HSBC profits rise less than expected
HSBC, Europe’s biggest bank, said full-year net income rose 1.9pc as bad-debt impairments rose and profit in Asia fell.
Earnings increased to $5.83bn from $5.73bn a year earlier, the lender said today in a statement.
Loan impairment charges and other credit risk provisions rose to $26.5bn in 2009 compared with $24.9bn the previous year, the company said.
Pretax profit in Hong Kong declined to $5.03bn from $5.46bn, and fell 11pc in the rest of Asia-Pacific to $4.2bn.
“Huge challenges and risks remain for all of us,” said Chairman Stephen Green in the statement.
The bank plans to trade its shares in Shanghai and moved Chief Executive Officer Michael Geoghegan to Hong Kong from London last month to sharpen its focus on Asia.
HSBC halted consumer finance loans in the US after racking up provisions of at least $70bn in the past four years following its acquisition of US subprime lender Household International Inc.
“There were a lot of people who were pushing the stock up as a top stock for this year,” said Simon Maughan, an analyst at MF Global Securities Ltd, who has a “neutral” recommendation on the bank. “The environment isn’t there to develop these earnings.”
Bonus to charity
HSBC fell 2.93pc to 698.5 pence as of 8:47am in London, the biggest decline in the FTSE 350 Index of five UK banks.

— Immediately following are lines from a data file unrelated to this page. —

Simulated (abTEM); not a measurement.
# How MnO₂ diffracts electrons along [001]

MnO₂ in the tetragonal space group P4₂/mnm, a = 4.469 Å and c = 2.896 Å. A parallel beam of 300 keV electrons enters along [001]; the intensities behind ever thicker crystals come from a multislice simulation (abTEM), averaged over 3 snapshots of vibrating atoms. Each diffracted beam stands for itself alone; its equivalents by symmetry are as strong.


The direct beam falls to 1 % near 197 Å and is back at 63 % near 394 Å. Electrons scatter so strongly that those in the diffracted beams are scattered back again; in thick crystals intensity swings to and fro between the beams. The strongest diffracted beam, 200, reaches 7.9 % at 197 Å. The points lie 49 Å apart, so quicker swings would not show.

Geoghegan plans to give as much as £4m of his bonus to children’s charities, according to a separate emailed statement.
Pretax profit at the investment banking unit more than tripled to $10.5bn from $3bn. It was the only one of HSBC’s divisions to report a gain in profit.
The bank’s North American unit posted a loss of $7.74bn from a loss of $15.53bn, the bank said.